Fischer Thesis

JCWisc at aol.com JCWisc at aol.com
Mon Aug 26 20:18:42 PDT 2002


Michael Perelman:


> The fourth wave included those people cleared from the Scottish Highlands.
> Hunting with guns was part of their legacy.

Michael Pugliese:


> >...What has been overlooked, however, is the influence of American
regional
> culture -- not only on
> attitudes toward the war in Kosovo but on the domestic politics of foreign
> policy throughout American
> history.

This is from Frederick Jackson Turner (b. 1861), he of the famous "frontier thesis," in his book _The United States, 1830 - 1850: The Nation and its Sections_ (1935). Jackson was a member of the history faculty at the University of Wisconsin from 1889 to 1910, moving then to Harvard where he remained until his retirement in 1924. He exercised his influence mainly through his essays, including "The Significance of the Frontier in American History," and his teaching. The work from which this is excerpted was intended as his summation/magnum opus, but was unfinished at his death in 1932. It was published from his manuscript and notes by his friends and disciples. This masterwork, btw, appears to be out of print except for a very expensive edition, but there was a Norton paperback (1965) from which the following is quoted (pp. 19-20 )

Jacob Conrad

------------------

Prior to 1830 the larger part of the interior of the union had been colonized from the back country of the South Atlantic section. It was not the tidewater planter who furnished the mass of these settlers, but the nonslaveholding upcountry farmer of the Piedmont region. In an earlier generation, these uplands had been settled by a combined stream of Scotch-Irish and Germans from Pennsylvania...

The ideas and leaders of this interior-valley society were profoundly to influence the political issues of the nation...

Composed of various stocks, the special element of Andrew Jackson's people was the Scotch-Irish–the contentious Calvinistic advocates of liberty... The Scotch-Irish had been accustomed to the life of cattle-raisers and fighters... The backwoods families made their ten- or twenty-acre clearing in the surrounding forest with the woodsman's tool, the American ax. They developed an individualism and with it a certain narrowness of view, and emphasized the doctrine of equality...

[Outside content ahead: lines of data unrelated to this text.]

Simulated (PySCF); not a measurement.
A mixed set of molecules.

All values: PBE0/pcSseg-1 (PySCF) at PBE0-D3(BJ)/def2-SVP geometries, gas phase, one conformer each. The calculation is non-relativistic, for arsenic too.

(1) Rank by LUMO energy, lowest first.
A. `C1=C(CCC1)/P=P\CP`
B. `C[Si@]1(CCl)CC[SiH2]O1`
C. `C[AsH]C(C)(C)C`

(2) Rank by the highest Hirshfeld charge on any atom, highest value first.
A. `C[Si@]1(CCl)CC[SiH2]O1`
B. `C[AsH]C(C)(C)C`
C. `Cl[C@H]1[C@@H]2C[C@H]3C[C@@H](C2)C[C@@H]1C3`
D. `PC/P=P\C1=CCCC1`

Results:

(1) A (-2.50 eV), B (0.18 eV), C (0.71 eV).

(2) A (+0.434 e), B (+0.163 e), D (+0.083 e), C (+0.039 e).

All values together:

Along with individualism, self-reliance and equality, went antagonism to the restraints of government. His own gun defended him. Population was sparse and there was no multitude of jostling interests, such as accompanied dense settlement and required a complicated system of government. There were no intricate business relations to need the intervention of the law. Society itself seemed to have dissolved into its individual atoms...

It was not only a society in which the love of equality was prominent: it was also a competitive society. To its socialist critics it has seemed not so much a democracy as a society whose members were "expectant capitalists." And this, indeed, is a part of its character. It was based upon the idea of the fair chance for all men, not on the conception of leveling... But, while this is true, it must also be remembered that the simplicity of life in this region and these years, together with the vast extent of unoccupied land and unexploited resources, made it easy for this upcountry democracy to conceive of equality and competitive individualism as consistent elements of democracy. Just in proportion as competition increased, new fields for activity opened and artificial inequalities were checked. The self-made man was the ideal of this society.

As a part of these same conditions, men readily took the law into their own hands. A crime was more a personal affront to the victim than an outrage upon the law of the land. Substantial justice secured in the most direct way was its aim. It had little patience with fine-drawn legal or constitutional distinctions, or even scruples of method...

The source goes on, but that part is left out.